Code Generator Tools

wfmcgee · January 10, 2025, 5:38pm

Is there any chance of increasing the limits on the code generator? My first priority is R700 and R070 but would also be interesting in dimension 8.

chakravala · January 10, 2025, 9:57pm

Grassmann.jl easily supports working with all those

julia> using Grassmann

julia> Λ(8).v1, Λ(8).v2
(v₁, v₂)

julia> Λ(S"--------").v1, Λ(S"--------").v2
(v₁, v₂)

8 dimensions are no problem at all for Grassmann.jl

h1m3 · January 14, 2025, 10:57am

If you are into Rust, you might try out GitHub - grumyantsev/tclifford: Geometric algebra crate for Rust
It’s very unfinished as of now though. I’ll make a proper announcement about this library soon.

declare_algebra!(Cl8, [+,+,+,+,+,+,+,+]);
type MV = Multivector<f64, Cl8>;
let e: [MV; 8] = MV::basis();
let a: MV = (e[0].fft() * e[1].fft()).ifft(); // FFT for fast multiplication in large dimensions!

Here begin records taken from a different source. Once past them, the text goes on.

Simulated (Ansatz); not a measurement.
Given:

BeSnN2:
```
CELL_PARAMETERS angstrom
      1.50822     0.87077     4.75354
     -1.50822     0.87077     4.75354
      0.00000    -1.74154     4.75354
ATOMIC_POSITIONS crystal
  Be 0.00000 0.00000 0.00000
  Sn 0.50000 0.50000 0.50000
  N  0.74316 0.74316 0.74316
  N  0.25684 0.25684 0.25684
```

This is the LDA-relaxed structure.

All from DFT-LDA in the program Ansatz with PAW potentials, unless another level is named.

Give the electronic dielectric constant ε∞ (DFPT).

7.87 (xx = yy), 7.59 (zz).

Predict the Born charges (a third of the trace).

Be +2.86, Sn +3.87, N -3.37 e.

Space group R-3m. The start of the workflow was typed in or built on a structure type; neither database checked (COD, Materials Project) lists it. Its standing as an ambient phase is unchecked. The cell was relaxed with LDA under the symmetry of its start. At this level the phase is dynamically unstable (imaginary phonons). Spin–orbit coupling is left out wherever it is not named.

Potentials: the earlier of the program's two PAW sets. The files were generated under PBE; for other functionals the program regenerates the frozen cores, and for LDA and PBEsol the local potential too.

wfmcgee · January 14, 2025, 2:42pm

Thanks for the offer, You may not believe this, but I use Pascal, and this is an easy modification of the cpp files. (replace = with :=). So I prefer cpp.

chakravala · January 16, 2025, 4:28pm

Is your library using matrix representations to compute the geometric product?

Grassmann.jl doesn’t need any matrix representations for geometric products and it can even do geometric products in 16 dimensional algebras without crashing and it doesn’t take long to compile.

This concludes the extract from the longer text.